You are viewing a plain text version of this content. The canonical link for it is here.

Posted to user@cassandra.apache.org by Alex Yiu <bi...@gmail.com> on 2010/07/20 21:58:29 UTC

more questions on Cassandra ACID properties

Hi,

I have more questions on Cassandra ACID properties.
Say, I have a row that has 3 columns already: colA, colB and colC

And, if two *concurrent* clients perform a different insert(...) into the
same row,
one insert is for colD and the other insert is for colE.
Then, Cassandra would guarantee both columns will be added to the same row.

Is that correct?

That is, insert(...) of a column does NOT involving reading and rewriting
other existing columns of the same row?
That is, we do not face the following situation:
client X: read colA, colB and colC; then write: colA, colB, colC and colD
client Y: read colA, colB and colC; then write: colA, colB, colC and colE


BTW, it seems to me that insert() API as described in the wiki page:
http://wiki.apache.org/cassandra/API
should handle updating an existing column as well by the replacing the
existing column value.

If that is the case, I guess we should change the wording from "insert" to
"insert or update" in the wiki doc
And, ideally, insert(...) API operation name would be adapted
to update_or_insert(...)


Looking forward to replies that may confirm my understanding.
Thanks!


Regards,
Alex Yiu

Re: more questions on Cassandra ACID properties

Posted by Alex Yiu <bi...@gmail.com>.

Hi, all,
(Jonathan Ellis, Jonathan Shook, Aaron Morton)
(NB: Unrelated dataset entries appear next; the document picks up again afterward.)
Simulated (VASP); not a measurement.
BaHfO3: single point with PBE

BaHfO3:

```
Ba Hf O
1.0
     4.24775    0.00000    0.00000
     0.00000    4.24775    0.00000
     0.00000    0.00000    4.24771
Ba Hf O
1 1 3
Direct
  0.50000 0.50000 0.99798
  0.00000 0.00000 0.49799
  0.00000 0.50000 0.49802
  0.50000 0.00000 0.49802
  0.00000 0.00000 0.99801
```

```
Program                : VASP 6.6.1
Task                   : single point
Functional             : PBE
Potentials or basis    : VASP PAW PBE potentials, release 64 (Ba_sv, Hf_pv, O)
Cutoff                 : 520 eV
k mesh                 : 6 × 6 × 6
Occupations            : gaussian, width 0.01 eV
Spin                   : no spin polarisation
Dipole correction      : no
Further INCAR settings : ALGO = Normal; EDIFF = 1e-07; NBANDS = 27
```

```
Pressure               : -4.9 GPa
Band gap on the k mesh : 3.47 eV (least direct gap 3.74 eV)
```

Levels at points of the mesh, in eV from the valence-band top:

Thanks for the confirmation.

JonE, the "update" wording has been added to wiki page w.r.t. to insert and
mutation API.


Regards,
Alex Yiu



On Tue, Jul 20, 2010 at 2:02 PM, Jonathan Ellis <jb...@gmail.com> wrote:

> On Tue, Jul 20, 2010 at 2:58 PM, Alex Yiu <bi...@gmail.com>
> wrote:
> > Say, I have a row that has 3 columns already: colA, colB and colC
> > And, if two *concurrent* clients perform a different insert(...) into the
> > same row,
> > one insert is for colD and the other insert is for colE.
> > Then, Cassandra would guarantee both columns will be added to the same
> row.
> > Is that correct?
>
> Yes.
>
> > That is, insert(...) of a column does NOT involving reading and rewriting
> > other existing columns of the same row?
>
> Right.
>
> > If that is the case, I guess we should change the wording from "insert"
> to
> > "insert or update" in the wiki doc
>
> That would be a good change.  (Click "Login" to create an account.)
>
> --
> Jonathan Ellis
> Project Chair, Apache Cassandra
> co-founder of Riptano, the source for professional Cassandra support
> http://riptano.com
>

Re: more questions on Cassandra ACID properties

Posted by Jonathan Ellis <jb...@gmail.com>.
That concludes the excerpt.